For Figure 1, I suggest you replace these figures with ones without shading. You could use “set scheme s1color” or “set scheme s1mono” to change the graph scheme to one without the background, set the graph elements individually, or use the graph editor to achieve this. I also suggest a space before the opening parenthesis on the three y-axes. You could also consider having the three graphs in a single column (option “col(1)” if you are using “graph combine”), to avoid the “hole” at the bottom right, but these points about shading and panel arrangement are clearly just a matter of taste.

·

Basic reporting

The reporting is clear and the edits/additions the authors have made have improved the clarity and thoroughness of this reporting.

Experimental design

I appreciate the added statistical testing the authors conducted.

Validity of the findings

The authors provide a useful conclusion that also points to some new areas for future research.

Additional comments

A very minor point of clarification: lines 95-96 say that NIH requires a data management and sharing plan. That is not the case at the moment – is has not yet been determined when that policy will go into effect.

Reviewer 4 ·

Basic reporting

The authors have done an excellent job incorporating the feedback from reviewers, which has greatly improved the clarity and communication of the impact of this research. After reading through the revised manuscript, I have just one point where additional clarification is needed:

Lines 94-96 – the National Institutes of Health (NIH) currently does not require data management and sharing plans broadly. The citation referenced in the manuscript is to a draft of a potential policy that the NIH may adopt. My suggestion is to reword that sentence to read something like, “For example, the National Institutes of Health indicates they may expand upon existing data sharing requirements and require data management and sharing plans more broadly moving forward (National Institutes of Health, 2019).”
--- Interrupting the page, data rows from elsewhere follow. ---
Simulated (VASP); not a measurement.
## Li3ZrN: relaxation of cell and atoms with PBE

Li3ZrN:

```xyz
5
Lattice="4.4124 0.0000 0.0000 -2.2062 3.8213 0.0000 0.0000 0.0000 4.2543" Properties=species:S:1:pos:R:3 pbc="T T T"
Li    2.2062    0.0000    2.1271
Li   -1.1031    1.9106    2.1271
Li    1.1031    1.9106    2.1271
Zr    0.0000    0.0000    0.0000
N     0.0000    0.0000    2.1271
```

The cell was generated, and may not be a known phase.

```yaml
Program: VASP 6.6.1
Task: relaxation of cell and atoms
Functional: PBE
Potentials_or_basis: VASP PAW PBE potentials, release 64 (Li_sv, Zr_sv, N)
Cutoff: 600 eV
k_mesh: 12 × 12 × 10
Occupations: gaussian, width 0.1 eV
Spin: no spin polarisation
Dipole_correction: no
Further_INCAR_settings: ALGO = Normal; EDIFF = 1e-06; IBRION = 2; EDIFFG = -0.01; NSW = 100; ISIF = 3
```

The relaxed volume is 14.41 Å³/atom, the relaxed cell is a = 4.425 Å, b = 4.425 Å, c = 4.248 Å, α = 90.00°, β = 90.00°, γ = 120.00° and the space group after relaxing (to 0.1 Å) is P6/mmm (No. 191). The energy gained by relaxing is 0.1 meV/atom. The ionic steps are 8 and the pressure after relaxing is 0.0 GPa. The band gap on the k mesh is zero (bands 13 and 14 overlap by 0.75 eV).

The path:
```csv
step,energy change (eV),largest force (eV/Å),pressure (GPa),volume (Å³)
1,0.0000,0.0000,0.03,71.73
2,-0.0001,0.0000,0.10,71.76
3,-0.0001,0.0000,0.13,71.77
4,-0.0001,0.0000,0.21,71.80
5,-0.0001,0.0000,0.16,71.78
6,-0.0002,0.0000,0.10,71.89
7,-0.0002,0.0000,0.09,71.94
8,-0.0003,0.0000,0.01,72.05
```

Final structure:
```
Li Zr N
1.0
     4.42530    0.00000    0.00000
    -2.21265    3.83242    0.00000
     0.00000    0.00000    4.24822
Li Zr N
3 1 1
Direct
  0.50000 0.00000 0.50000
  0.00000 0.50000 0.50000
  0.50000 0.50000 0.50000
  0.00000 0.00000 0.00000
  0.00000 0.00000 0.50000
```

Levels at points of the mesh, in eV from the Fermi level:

Here is a link to the existing NIH data sharing requirements for context: https://grants.nih.gov/policy/sharing.htm

Experimental design

Authors addressed all comments made on the original manuscript, which has resulted in better description of the research design and process. I have no further comments.

Validity of the findings

Again, the authors sufficiently clarified the findings of this research by providing additional explanation or adding citations. Thank you as well to the authors for uploading their raw data and Stata code to Figshare. A suggestion I would make is to consider adding documentation to these files to help contextualize the process of analysis and better assist potential future users of the data.

Additional comments

The authors have revised this manuscript and it now more strongly communicates the outcomes of their research. A final comment I will make is in regards to the Conclusion. While the authors did an excellent job of summarizing limitations and future research, I still feel the paper ends rather abruptly. I would encourage adding some additional lines that perhaps situate this manuscript in the context of existing literature, reiterate how it contributes to that literature, and how it provides a stepping stone for further research in this area moving forward.

Version 0.1 (original submission)

· Feb 19, 2020 · Academic Editor

Major Revisions

Four reviewers have provided comments on your interesting manuscript and their impressions are generally favourable, as are mine. However, there are some issues that need to be addressed. The reviewers have commented more on the context, coding, interpretation, and reporting of results and I have added a number of, mostly statistical, comments further below which you should respond to in the same way as the reviewers’ comments.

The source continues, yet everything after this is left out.